Kapka Kassabova interview
In our longlisted author interview Kapka Kassabova tells us she’s long admired the books associated with the Baillie Gifford Prize and that borders have haunted her all her life.
What does it feel like to be longlisted?
It feels like an honour and a recognition of all that I put into Border. I've long admired the quality of the books associated with this prize every year.
What inspired you to write this book?
My experience of growing up behind an ultra-hard border - that of the Iron Curtain - where people died for trying to cross it. Borders have haunted me all my life. And just as importantly - the people of the border as I started meeting them. They were inspiring because their experiences are important and timeless.
How did you research?
I travelled solo for extended periods of time in the border regions of the book. I sought out informal encounters and conversations with people, though I later also contacted experts in the field (such as the expert on East German fugitives along this border; an Ottomanist to help me with Turkish and archaic Turkish words). The rest of the research consisted of hunting down books on the many aspects of history and life in the regions I covered. These included subjects that I already knew something about but now had personal accounts of (Islam in the south-east Balkans; the murder of border fugitives along this border during the Cold War). There were also aspects of history and current life that I only learned about during the journey (the Metaxas Line, trade and traffic between border towns).
For anyone who wants to explore the subject further, which book(s) would you recommend?
On Soviet and post-soviet life, told first-hand - all the work of Svetlana Alexievich, Bulgarian Reportages in Absentia (The Truth That Killed) by Georgi Markov. On the south-east Balkans/ Communist and post-communist Bulgaria – East of the West by Miroslav Penkov, Shadowland by Elizabeth Kostova (fiction). Le sourire du chien by Dimana Trankova, just published in France. A richly compulsive novel that takes you on a terrifying and enlightening journey through post-communist Bulgaria, and also a journey through time all the way back to the Thracians.
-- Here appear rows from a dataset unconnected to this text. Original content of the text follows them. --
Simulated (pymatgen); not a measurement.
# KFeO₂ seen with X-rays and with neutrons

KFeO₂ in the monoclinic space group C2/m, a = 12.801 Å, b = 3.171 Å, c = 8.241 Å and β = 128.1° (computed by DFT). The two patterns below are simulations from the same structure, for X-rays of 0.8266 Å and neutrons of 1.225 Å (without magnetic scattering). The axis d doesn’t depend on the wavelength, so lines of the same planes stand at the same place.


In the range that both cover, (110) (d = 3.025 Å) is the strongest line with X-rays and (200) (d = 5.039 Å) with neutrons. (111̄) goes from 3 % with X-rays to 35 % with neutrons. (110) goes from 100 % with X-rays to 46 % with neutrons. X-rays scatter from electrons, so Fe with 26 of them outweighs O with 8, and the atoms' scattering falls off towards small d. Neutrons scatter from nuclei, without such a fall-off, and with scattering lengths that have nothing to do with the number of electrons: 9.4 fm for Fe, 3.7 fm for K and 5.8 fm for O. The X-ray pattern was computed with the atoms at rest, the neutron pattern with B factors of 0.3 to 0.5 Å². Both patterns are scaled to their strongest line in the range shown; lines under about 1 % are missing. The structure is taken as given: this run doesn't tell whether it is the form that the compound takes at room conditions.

Did your perception of what ‘border’ means in today’s world change after writing the book?
Yes, in the sense that I began to grasp the complexity of the border spectrum and how quickly the status of a border can change. Wherever a hard border falls, there is a hopefulness about ourselves and others. Wherever a hard border appears, it is cemented with hatred and fear overtime. But its fate is to fall, eventually. That was a revelation: no border lasts forever.
And no - in the sense that it confirmed my intuitive understanding that hard borders of the kind that I'm writing about are fundamentally a stupid and backward invention. Their prolonged existence creates a society (or is the expression of such a society) where the oppressed and the oppressor miserably dwell. Life in the shadow of a hard border is a microcosm of a society turned not only on its neighbours, or perceived enemies or invaders, but most tellingly - on itself.
What are you working on next?
A book of non-fiction about the people of the two ancient lakes in Macedonia and Albania where my maternal family line originates - and about how we carry the past with us.